Rajouri/Arsalan Bhat/

Central Government employees and pensioners may see another rise in their Dearness Allowance (DA) and Dearness Relief (DR) from July 2026, as the latest inflation data released by the Labour Bureau indicates a gradual upward trend.

According to the data released on 27 February 2026, the All-India Consumer Price Index for Industrial Workers (CPI-IW) rose by 0.4 points in January 2026, reaching 148.6. This index forms the basis for calculating DA/DR for Central Government employees and pensioners.

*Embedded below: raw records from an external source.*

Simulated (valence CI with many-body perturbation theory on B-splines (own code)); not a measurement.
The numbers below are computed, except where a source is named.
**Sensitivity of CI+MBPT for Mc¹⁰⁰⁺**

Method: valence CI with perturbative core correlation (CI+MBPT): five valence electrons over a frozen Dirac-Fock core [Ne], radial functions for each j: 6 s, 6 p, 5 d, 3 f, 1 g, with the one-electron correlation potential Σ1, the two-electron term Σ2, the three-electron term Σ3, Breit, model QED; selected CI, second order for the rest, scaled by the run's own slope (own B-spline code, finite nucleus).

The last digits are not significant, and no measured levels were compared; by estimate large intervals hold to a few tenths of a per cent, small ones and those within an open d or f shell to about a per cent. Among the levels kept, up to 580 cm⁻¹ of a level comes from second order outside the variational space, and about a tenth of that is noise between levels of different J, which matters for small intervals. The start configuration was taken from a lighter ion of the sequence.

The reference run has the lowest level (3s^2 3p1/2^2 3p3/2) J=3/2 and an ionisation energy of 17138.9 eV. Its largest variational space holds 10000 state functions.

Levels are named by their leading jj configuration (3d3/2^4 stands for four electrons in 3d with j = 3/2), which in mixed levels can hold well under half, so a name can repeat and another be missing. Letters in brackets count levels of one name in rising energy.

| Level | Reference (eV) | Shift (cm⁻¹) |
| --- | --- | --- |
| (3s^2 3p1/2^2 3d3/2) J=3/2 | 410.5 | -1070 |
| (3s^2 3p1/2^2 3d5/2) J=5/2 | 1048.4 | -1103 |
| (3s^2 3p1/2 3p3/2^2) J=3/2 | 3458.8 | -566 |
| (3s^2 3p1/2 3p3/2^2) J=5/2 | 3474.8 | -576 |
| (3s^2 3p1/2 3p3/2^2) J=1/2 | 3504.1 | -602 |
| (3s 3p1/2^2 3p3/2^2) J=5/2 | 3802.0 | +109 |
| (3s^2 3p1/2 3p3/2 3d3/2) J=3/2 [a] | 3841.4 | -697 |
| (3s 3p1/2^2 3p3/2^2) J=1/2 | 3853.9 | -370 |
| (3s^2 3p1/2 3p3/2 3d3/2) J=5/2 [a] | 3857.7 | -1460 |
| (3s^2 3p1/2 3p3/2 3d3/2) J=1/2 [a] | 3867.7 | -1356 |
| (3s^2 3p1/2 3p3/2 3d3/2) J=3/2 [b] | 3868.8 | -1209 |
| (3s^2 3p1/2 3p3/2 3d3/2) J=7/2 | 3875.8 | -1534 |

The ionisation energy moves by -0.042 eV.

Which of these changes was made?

With the January index included in the calculation cycle for the July 2026 revision, the projected DA/DR has already reached about 60.85% in the first month of calculation. The CPI-IW figures for the next five months (February to June 2026) will ultimately determine the final DA/DR rate to be implemented from July 2026.

Experts estimate that if the CPI-IW remains unchanged during the remaining months the DA/DR could rise to around 63% from July 2026. However, the final percentage will depend on inflation trends in the coming months.

Meanwhile, the DA/DR effective from January 2026 has been finalized at 60%, marking a 2% increase over the previous rate. As per the usual procedure, the proposal is expected to receive approval from the Union Cabinet shortly.

Once approved, the Department of Expenditure under the Ministry of Finance will issue the official Office Memorandum (OM) announcing the revised DA/DR rates.

Central Government employees and pensioners across the country are now keenly awaiting the Cabinet’s formal approval, which is expected in the coming days.